Chrysler and General Motors announced this week that they would shrink their dealer base in the U.S. Chrysler will close 789 dealers, leaving them with approximately 2400 stores in the U.S. General Motors announced the closing of 1,100 dealers and hopes to be at a size of 3,600 dealers at the end of 2010. While Chrysler dealers will be "forced out" by June 9, GM is positioning for a smoother closing of its stores, with each shutting down when it runs out of inventory. Unlike Chrysler's announcement, GM's list of closing dealers will not be made public, leaving that decision to each dealer.
What happens to my GM or Chrysler vehicle warranty?
Your warranty is valid through its term, regardless of where you bought your vehicle. In March, President Obama announced that the U.S. Government would provide the backing for Chrysler and GM vehicle warranties under the "Warrantee Commitment Program."

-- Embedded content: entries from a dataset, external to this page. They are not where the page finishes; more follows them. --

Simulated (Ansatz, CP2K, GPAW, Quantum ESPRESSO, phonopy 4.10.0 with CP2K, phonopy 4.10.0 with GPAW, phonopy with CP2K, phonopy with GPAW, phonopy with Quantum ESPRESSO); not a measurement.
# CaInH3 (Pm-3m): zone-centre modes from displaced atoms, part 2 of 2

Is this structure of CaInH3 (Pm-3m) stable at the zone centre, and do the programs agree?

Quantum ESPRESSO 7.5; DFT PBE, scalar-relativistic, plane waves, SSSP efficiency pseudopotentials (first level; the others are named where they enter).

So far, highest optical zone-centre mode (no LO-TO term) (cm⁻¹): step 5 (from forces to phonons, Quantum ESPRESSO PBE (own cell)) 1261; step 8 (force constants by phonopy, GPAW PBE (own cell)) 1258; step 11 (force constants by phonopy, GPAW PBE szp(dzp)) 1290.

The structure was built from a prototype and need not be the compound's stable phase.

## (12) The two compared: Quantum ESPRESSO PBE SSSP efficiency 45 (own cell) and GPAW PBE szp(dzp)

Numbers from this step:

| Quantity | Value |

|Company||No. of Dealers||Market Share||Dealers Per 1 pt Market Share|
|Ford Motor Co.||3723||15.7||237|
|Honda Motor Co.||1304||12.4||105|
|Toyota Motor Corp.||1470||15.4||95|
Market data shown reflective of April 2009, courtesy of Autodata. Chrysler dealer total is effective June 9; GM dealer total is estimate for end of 2010.
Can I take my vehicle for service and warranty work to another (surviving) dealer?
Yes, but make sure it's a certified dealer. If you're going to take your Chrysler, Jeep or Dodge vehicle in for warranty work, you can do so at a closing dealership until June 9. After that time, Chrysler will no longer pay those dealers for warranty work. GM vehicles will receive service and warranty work at closing dealers until they shut down.
Will there be good deals on these vehicles?
The Chrysler dealerships to close will have about 44,000 units on hand, or roughly what Chrysler, Jeep and Dodge sell across the country every 2-3 weeks (using April's sales numbers as a guide). There will be deals, but be warned that if those 44,000 aren't sold before June 9, Chrysler will work to redistribute them to other dealers. Whether the best deals will be had before or after June 9 is likely negligible; if you're interested in a Chrysler, Jeep or Dodge product, you will save a lot of money on a new purchase right now. One important factor to keep in mind is that approximately 10% of those remaining units are 2008 vehicles. Be careful the car you're looking at hasn't been sitting on the lot inactive for too long; cars actually do "rot." GM's dealer announcement is a different story, since the company isn't releasing the names of the closing dealers. However, inventory on lots of closing dealers amounts to 68,000 units. Dealers who chose to disclose their shut down may provide better deals.
How many people and jobs are affected by closing dealers?
The impact on communities will be significant. Since dealers typically employ about 50 people and contract with a handful of suppliers (consider the business that sells paper or office furniture to each dealer), there will be impact within the community. Some economists, however, believe that the impact will be less than expected, since dealers typically have a high turnover rate and technician jobs were in a short supply already. But, the related aspects of dealer closings are certain: think of the little league baseball teams and charities that receive funding from do-gooding dealers. Even real estate is affected; car dealerships usually set the market for commercial real estate in smaller communities. When those go empty, the entire city feels the pain.
Why Were These Dealers Chosen?
Both Chrysler and GM have expressed interest to shrink their dealer base. Company officials cite various data points related to choosing these dealers, but the main one is performance. GM said that the average dealer of the 1,100 affected only sold 35 cars in all of 2008. Chrysler cites similar numbers, with half their closing dealerships selling less than 100.
But, even after these reductions by Chrysler and GM, they still have more dealers than other manufacturers. Using April 2009's sales data as a proxy, Toyota has approximately 95 dealers per 1 point of market share in the U.S., while Chrysler has 256 and GM will have 172 (at the end of 2010). This means that, effectively, Toyota is able to sell more vehicles per dealership.
Can dealers do anything about this?
Typically, dealers would have protection under state franchise laws against such events. However, in Chrysler's case, those franchise laws are not applicable since the company declared Chapter 11 bankruptcy. Chrysler dealers can (and likely will) protest the process by which they were chosen (sales volume, number of brands in the store, the area in which the dealership operated). But after June 9, the selected Chrysler, Jeep and Dodge dealers will have to take down their signs. GM dealers will likely organize their own group, but details of that are unclear at this time.